Clive Palmer and the Liberals are pairing up – just forget those Nazi references | Australia news
Scott Morrison was questioned extensively on Wednesday about how the Liberals and Nationals could seal a preference deal with Clive Palmer’s United Australia Party despite the treatment of workers at Queensland Nickel.
Although Palmer has now promised to pay workers $7m in outstanding entitlements, the commonwealth had to step in to pay $74m through the unpaid wages safety net, the Fair Entitlement Guarantee, when the company went into liquidation.
Morrison brushed off any suggestion that past bad blood between the Coalition and Palmer should prevent a preference deal: “Look, I’m not going to be held back by that, nor am I here to offer any defences of Mr Palmer,” he told reporters.
“He’s big enough to do that for himself. Parties will have discussions before close of nominations and the preference tickets, which will be issued next week in the normal course of events.”
It’s an extraordinary rapprochement after Palmer was persona non grata in Australian politics. Here is what the Liberals and Palmer have previously said about each other.
The Liberals on Clive Palmer
On 6 June Scott Morrison said: “He’s got to settle up with people up in Townsville. I mean, he’s left a bitter taste in the mouths of a lot of people up in Townsville and I think it will be a while before people trust him again.”

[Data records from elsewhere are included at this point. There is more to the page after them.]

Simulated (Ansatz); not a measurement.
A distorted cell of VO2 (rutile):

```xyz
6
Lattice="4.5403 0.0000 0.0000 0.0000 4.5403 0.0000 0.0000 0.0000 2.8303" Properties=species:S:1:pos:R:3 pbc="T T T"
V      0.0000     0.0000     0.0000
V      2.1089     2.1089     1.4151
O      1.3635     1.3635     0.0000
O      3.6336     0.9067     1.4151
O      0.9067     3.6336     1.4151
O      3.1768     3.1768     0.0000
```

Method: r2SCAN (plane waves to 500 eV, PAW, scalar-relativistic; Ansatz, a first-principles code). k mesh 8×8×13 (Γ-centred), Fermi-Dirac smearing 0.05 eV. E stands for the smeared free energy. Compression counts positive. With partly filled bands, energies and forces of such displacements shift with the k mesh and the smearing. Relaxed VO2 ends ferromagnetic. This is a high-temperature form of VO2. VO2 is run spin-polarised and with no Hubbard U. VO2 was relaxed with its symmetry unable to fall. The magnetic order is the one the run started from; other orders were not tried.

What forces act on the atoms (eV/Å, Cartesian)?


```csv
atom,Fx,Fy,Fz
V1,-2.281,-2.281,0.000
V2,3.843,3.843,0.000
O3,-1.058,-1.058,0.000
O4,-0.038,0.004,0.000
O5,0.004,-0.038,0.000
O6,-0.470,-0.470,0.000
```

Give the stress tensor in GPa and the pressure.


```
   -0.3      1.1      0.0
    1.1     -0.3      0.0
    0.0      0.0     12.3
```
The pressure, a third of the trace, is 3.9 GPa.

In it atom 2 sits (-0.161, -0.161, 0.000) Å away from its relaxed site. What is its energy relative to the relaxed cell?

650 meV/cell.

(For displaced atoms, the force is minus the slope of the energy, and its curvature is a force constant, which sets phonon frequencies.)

On 7 June the home affairs minister Peter Dutton told 2GB Radio: “Well I don’t understand his game. I think he needs to accept that he’s created huge problems in Townsville and he needs to make amends up there. People are owed money and I think Clive needs to deal with the past before he starts splashing out money into the future.”
Morrison, then the treasurer, also told 5AA Radio: “Well, Mr Palmer has a lot of explaining to do to people, especially up there in Townsville. I think he’s got to settle a lot of scores up there. As you know, the government had to step in and guarantee people’s entitlements out of the scheme we have up there and we’re pursuing that matter and that is before the courts, so I won’t say any more about that … In terms of Mr Palmer, thinking of him quite separately, we’ve seen that movie before and I’m not sure Australians want to see it again.”
On 21 June, Dutton said: “I just can’t believe that he thinks the brand is strong in Queensland where he lives.”
In July Malcolm Turnbull said: “Well, Clive Palmer should pay all his debts, he should pay all the money that’s due … He should pay all his debts. That’s what people in Townsville say to me. They say if Clive’s – Clive’s got his – if he’s in the money again, as he says, then he should take the opportunity to pay his debts.”
Clive Palmer on the Liberals
Clive Palmer has also changed his tune on the Liberals.
In April 2016 he refuted allegations he had funnelled $200m out of the Queensland Nickel refinery to his other businesses.
Palmer lashed out at Morrison for suggesting the Australian Securities and Investments Commission would hold him accountable: “Scott Morrison said he would lean on ASIC to take action against me. His comments were similar to what Commandant Himmler used to use in the Gestapo in Germany,” he said.
In a marathon press conference at parliament house, Palmer also attacked the Liberals’ record on job creation: “What have [Malcolm] Turnbull, [Michaelia] Cash and [Scott] Morrison ever done to create jobs? What jobs have they even established or created?”
In an interview with the Huffington Post in June 2016: “I’m not basically a politician. I think parliament should be a place the community serves and reflects what’s happening. Once you’ve done three years in that place, it’s worse than three years in Alcatraz.”